Infrastructure replacements to both sidewalks and power poles will be ongoing in Dawson Creek this week and into next few months.
Motorists and pedestrians have no doubt noticed the sidewalk, curb and gutter replacement taking place on the west side of 8 Street between 90 and 96 Avenues.
“This project is the main one this year for sidewalks,” said Kevin Henderson, director of infrastructure and sustainable development for the City of Dawson Creek.
“That one had been identified and on our list for a number of years on one that needed to be completed, but it was just a matter of when we would have funding targeted for that specific project.”
He said the work began a couple weeks ago with sod cutting, excavation, and gravel compaction, and should wrap up with concrete pouring over the next few weeks.
“Within a couple of weeks the concrete work should be done, and then there’s some landscaping and driveway tie-ins that will need to be done, so two to three weeks and it should be done,” said Henderson.
He said 8 Street may be reduced to single-lane, alternating traffic while the concrete work is ongoing, but the intersecting avenues should remain open unless concrete pouring is taking place at those respective intersections.
The project has an approved budget of $500,000 and is being undertaken by DGS Astro Paving. Henderson said another $51,000 has been budgeted for spot repairs in areas in the downtown core and other places.
“We try to target $400,000 to $500,000 a year in sidewalk replacement and renewal for those big projects, and we have a map showing some key spots we want to look at as we move forward,” he added.
Also, BC Hydro is advising residents of Dawson Creek and Pouce Coupe that crews will be out replacing power poles in the area of the next several months as part of an ongoing, province-wide maintenance program.
“We’re going to replacing about 55 poles in Dawson Creek, Pouce Coupe and area, and that is part of 8,500 wooden poles that are going to be replaced throughout the province,” said BC Hydro spokesperson, Jennifer Young.

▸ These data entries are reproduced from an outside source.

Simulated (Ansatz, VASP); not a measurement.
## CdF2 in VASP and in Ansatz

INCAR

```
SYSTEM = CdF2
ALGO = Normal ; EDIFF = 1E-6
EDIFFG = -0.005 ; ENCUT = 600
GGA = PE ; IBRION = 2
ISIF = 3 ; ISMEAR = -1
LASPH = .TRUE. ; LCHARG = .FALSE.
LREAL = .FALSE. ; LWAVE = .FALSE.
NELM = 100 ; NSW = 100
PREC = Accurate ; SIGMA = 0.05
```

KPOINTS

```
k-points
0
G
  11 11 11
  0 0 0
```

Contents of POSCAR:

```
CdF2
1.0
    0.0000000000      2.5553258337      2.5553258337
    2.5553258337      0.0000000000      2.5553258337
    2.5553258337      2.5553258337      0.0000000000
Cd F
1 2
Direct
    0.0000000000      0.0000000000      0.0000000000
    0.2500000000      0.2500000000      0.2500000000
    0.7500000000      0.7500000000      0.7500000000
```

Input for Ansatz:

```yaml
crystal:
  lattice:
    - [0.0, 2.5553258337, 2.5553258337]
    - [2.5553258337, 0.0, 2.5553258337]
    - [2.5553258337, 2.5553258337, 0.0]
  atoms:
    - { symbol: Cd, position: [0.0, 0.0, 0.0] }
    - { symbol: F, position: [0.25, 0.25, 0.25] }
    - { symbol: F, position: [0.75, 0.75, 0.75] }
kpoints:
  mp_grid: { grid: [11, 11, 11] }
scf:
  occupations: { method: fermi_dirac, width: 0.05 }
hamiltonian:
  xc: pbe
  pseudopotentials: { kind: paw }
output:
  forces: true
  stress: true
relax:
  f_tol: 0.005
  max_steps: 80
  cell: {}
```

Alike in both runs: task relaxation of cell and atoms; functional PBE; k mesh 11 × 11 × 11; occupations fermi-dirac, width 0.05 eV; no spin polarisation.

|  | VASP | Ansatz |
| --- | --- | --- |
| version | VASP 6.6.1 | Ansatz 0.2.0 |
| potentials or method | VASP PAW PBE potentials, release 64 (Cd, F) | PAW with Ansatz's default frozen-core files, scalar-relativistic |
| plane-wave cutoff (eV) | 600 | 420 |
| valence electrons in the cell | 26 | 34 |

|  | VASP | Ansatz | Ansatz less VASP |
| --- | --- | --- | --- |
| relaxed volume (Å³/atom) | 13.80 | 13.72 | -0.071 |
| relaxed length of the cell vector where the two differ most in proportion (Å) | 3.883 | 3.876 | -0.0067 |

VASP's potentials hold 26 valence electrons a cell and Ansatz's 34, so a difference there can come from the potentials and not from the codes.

“We’ll start digging and setting poles probably starting this week, and it should be done by late September.”
She added the pole replacement program is a factor in BC Hydro’s proposed rate increases of 17 per cent over three years.
“It’s actually fairly routine. These poles have reached the end of their life – 40 years is kind of the typical life of these poles. It’s about the reliability and safety of the power [grid]. Over time, the poles weaken due to weather, insects, birds and other wildlife, so we regularly inspect the old poles and then replace them as necessary.”
Young said the pole replacements will not typically require any interruptions or disconnections to power, but if a planned outage was necessary, customers would be informed through door-to-door or mailed notification.
She added the pole replacement program is not part of BC Hydro’s proposed rate increases of 17 per cent over three years.